[Author Prev][Author Next][Thread Prev][Thread Next][Author Index][Thread Index]
Re: [Libevent-users] epoll erros
Maybe not too much help but it seems like strace would answer
possibilities 1, 2 and 3, that's how I typically track what is happening
with epoll inside libevent.
On Fri, Oct 22, 2010 at 01:38:45PM -0400, Nick Mathewson wrote:
> [summary: Nick looks for a bug, and finds only weirdness. But I think
> we're on to something, and we *are* making progress. Big find: there
> doesn't seem to be anything wrong with the changlist logic; something
> weird is up with epoll here. Could other people please help me look
> into this?]
>
> On Fri, Oct 22, 2010 at 12:20 AM, Gilad Benjamini
> <gilad@xxxxxxxxxxxxxxxxx> wrote:
> >> -----Original Message-----
> >> From: Nick Mathewson <nickm@xxxxxxxxxxxxx>
> >> Sent: Tuesday, September 21, 2010 7:43 PM
> >> To: libevent-users@xxxxxxxxxxxxx
> >> Subject: Re: [Libevent-users] epoll erros
> >> ...
> >>
> >> I just added a couple more detailed debugging messages in the git
> >> master branch to help try to figure out what exactly we're doing to
> >> epoll fd, and why. If you can get the same output with the new stuff
> >> from git master, that would be great.
> >>
> >
> > I am correct to assume these additions made it into 2.0.8-rc ?

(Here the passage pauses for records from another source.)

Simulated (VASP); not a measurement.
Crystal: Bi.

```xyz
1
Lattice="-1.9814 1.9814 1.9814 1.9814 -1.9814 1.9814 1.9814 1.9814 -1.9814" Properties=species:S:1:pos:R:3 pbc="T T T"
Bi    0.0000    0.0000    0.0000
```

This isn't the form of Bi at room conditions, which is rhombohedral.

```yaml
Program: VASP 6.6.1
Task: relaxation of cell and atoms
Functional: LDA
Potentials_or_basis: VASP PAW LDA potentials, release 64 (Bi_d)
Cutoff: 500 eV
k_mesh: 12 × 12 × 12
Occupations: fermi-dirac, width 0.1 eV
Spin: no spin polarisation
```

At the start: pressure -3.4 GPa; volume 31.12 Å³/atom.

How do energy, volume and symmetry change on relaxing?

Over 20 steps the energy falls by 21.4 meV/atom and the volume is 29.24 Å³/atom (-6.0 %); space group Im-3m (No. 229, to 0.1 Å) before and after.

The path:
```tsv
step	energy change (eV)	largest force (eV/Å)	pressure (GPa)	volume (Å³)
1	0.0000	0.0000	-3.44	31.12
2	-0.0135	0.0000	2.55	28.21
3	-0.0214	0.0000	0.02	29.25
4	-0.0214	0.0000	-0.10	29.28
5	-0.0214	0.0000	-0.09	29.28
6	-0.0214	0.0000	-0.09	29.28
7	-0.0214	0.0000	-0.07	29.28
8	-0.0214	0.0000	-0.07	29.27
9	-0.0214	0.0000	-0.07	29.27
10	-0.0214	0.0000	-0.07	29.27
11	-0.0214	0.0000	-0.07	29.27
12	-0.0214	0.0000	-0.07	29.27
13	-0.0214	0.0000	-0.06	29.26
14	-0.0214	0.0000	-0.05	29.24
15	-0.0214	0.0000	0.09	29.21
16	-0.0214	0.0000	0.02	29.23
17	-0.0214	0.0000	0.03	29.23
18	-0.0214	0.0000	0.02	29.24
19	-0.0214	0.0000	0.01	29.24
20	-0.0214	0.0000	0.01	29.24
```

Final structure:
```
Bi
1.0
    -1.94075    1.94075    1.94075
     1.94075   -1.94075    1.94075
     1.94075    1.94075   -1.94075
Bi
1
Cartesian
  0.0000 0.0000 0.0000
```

> > Assuming they did, I am attaching the output when run with 2.0.8-rc.
> >
> > If that's not enough, please direct me to the specific changes and I'll run
> > with them
>
> Hm. Here's the first instance of the bug at issue here. Let's see if
> it means anything. I've cut out some lines only having to do with
> timeout events, so everything that remains is about the
> soon-to-be-infamous fd 13:
>
> > [debug] event_del: 0x801e7618 (fd 13), callback 0x80105870
>
> Here's the first appearance of fd 13. It's in event 0x801e7618, which
> I'll be calling 618 for short. Note that this is a delete of an event
> that hasn't been added yet. That's allowed.
>
> > [debug] event_add: event: 0x801e7618 (fd 13), EV_WRITE call 0x80105870
>
> Then we add that event again. It's an EV_WRITE event.
>
> > [debug] Epoll ADD(4) on fd 13 okay. [old events were 0; read change was 0; write change was 1]
>
> And now fd 13 hits epoll for the first time. We add it for
> writing(4==EPOLLOUT), since the write change is 1 (1==EV_CHANGE_ADD)
>
> > [debug] epoll_dispatch: epoll_wait reports 1
> > [debug] event_active: 0x801e7618 (fd 13), res 4, callback 0x80105870
> > [debug] event_process_active: event: 0x801e7618, EV_WRITE call 0x80105870
>
> The event triggers! We process it....
>
> > [debug] event_del: 0x801e7618 (fd 13), callback 0x80105870
>
> Then delete it.
>
> > [debug] event_add: event: 0x801e7618 (fd 13), EV_READ call 0x80105870
>
> Now we add it. This time 618 is a write event on fd 13. Interesting!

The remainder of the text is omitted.